Ok. I really try to use the relation that since $A_{nxn}\quad$, $\det A^k = k^n \det A$
I can also use the $(a^3+b^3)$ and $(a^3-b^3)$ and stuck this expression seems is too much work for solve this problem.
$$[8^3-7^3-6\cdot 7^3 -4(7^3+6^3)+(5^3+4^3)+7\cdot 3^3+4(3^3-2^3)+1]\det A+1$$
Seems all the expression multiplier $\det A$ must be zero. But i suppose just the answer key.
By the Cayley-Hamilton theorem, $A$ is a root of its characteristic polynomial. Such polynomial is $$p_A(\lambda)=-\lambda^3+11\lambda^2+4\lambda-1\;,$$ so your matrix $B$ can be written as $$B=-A^5p_A(A)-Ap_A(A)+I=I\;.$$ Therefore $\det B=1$.

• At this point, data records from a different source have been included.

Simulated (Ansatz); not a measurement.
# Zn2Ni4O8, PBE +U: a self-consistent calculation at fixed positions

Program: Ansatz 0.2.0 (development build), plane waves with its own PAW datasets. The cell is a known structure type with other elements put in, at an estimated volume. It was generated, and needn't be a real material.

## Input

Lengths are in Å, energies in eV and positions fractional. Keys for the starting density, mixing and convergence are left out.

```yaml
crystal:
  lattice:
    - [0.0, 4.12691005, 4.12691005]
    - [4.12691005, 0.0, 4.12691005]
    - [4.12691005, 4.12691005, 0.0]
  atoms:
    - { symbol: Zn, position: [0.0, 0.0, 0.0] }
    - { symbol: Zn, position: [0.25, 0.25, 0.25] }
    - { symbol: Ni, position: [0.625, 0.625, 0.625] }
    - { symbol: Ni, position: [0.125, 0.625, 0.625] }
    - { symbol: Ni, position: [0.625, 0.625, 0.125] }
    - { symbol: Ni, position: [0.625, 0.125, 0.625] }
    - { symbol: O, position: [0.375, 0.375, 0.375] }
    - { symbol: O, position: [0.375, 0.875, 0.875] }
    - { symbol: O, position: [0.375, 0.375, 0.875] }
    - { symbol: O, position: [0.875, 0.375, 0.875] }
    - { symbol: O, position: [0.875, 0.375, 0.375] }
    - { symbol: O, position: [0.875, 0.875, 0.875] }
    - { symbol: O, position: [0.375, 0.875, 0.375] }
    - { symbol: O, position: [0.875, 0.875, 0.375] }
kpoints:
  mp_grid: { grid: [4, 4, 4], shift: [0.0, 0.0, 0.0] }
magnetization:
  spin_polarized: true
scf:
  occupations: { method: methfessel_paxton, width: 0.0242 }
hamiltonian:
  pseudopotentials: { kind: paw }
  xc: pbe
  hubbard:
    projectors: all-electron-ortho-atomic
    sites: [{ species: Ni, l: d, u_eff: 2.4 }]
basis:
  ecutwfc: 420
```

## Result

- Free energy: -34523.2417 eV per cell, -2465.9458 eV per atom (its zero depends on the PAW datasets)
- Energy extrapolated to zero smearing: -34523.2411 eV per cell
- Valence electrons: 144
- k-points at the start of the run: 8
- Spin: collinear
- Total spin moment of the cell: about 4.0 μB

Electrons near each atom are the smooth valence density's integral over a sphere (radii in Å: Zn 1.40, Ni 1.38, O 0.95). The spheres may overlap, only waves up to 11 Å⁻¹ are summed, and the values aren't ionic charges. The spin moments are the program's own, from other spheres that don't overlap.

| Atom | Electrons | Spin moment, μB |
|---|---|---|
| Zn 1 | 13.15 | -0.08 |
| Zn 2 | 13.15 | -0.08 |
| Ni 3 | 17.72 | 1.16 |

How did I notice? Well, in general, one feasible strategy could have been the following: we calculate the eigenvalues $\lambda_1$, $\lambda_2$, $\lambda_3$ of $A$ (which are all real as $A$ is symmetric) and then we get the eigenvalues of $B=q(A)$ by applying $q$, so $q(\lambda_1)$, $q(\lambda_2)$, $q(\lambda_3)$. The determinant of $D$ is then the product of these three quantities.
This is true because, if $A$ is similar to the matrix $D$ by means of a base change $M$, then $A^k$ is similar to $D^k$ by means of the same base change, so $q(A)$ is similar to $q(D)$, for every polynomial $q$ with real coefficients.
However, as soon as I computed the characteristic polynomial of $A$ (in order to get the eigenvalues), I immediately noticed that our polynomial $q$ could be written as $-x^5p_A(x)-xp_A(x)+1$.